There are some strange happenings going on in the world of retail today. Everyone seems pretty positive on retail now after being very negative just six months ago. This doesn't surprise me. Anyone that follows retail has seen it before, but let's take a look at some of the companies that have reported their same-store sales numbers in the last 24 hours, and see how the market is reacting.
First up is American Eagle Outfitters (Nasdaq: AEOS ) . The consensus estimate I saw from Reuters called for a 3.8% same-store sales increase, and the company slightly missed this by turning in 3%. In my opinion, that's not a material miss, because companies have many other options at their disposal for delivering profit growth. What's interesting is that such a performance is normally worthy of a tepid reaction from investors, but instead American Eagle Outfitters' shares were up 4% on Thursday.
A bit more interesting is Aeropostale (NYSE: ARO ) , which was expected to report a comparable-store sales decline of around 2.9%, but instead came in with a decline of 9.3%. Normally, that magnitude of a miss would be enough to send the market into a tizzy, but Aeropostale is up more strongly than American Eagle, with more than a 6% gain on the day Thursday.
There are others, too. Gap (NYSE: GPS ) , which has had an abysmal run of same-store sales results, continued the trend with a same-store-sales decline of 13% versus the expected 7.9% drop. Yet Gap shares are down less than 1% today. I'm a bit disappointed here, because I have Gap on my deep-value radar and I've been hoping investors will basically give up on the company, but it doesn't look like that is going to happen right now. New York & Co. (NYSE: NWY ) has a tale similar to Gap and Aeropostale; its same-store sales were down more than expected, but its shares are up more than 4%. It should be noted that New York & Co. did mention that it sees same-store sales trending positive next month.
Each company has tried to explain away its disappointing March sales by noting that the Easter holiday falls in April this year as opposed to in March last year, and that the Easter holiday weekend is generally a good one for them. But let's not pretend like people coming up with estimates were unaware of where Easter falls this year. In addition, some companies have provided other reasons (or excuses) for their current performance, as well as reasons for why their performance should be better or worse in the future.

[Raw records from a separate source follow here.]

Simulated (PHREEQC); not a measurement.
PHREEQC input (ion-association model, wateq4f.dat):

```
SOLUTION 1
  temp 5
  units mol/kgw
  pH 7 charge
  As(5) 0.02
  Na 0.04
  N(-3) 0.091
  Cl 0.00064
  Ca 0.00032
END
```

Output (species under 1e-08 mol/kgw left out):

But I think there is a simpler explanation for understanding retailers and retail investments. It's something my Foolish colleague, Seth Jayson, and I talk about often. The best time to invest in a retailer is when expectations are low and a valuation analysis suggests that little to no growth is expected. That way, if little or no growth materializes over a year or two, your "expectation-proof" portfolio will not react too badly and you will avoid a steep loss. However, if it turns out that everybody still needs T-shirts, denim, khakis, and the other odds and ends, then it's likely your portfolio will experience pretty pleasing gains from the better-than-expected results. My favorite part of such a strategy is that you don't have to get entirely wrapped up in a sales performance for any individual month or try to make sense of why sales went one way and stock prices the other. Make a reasonable assessment of what a company can do and pay a reasonable price for that assessment -- leave all the other guessing-game activity to everyone else.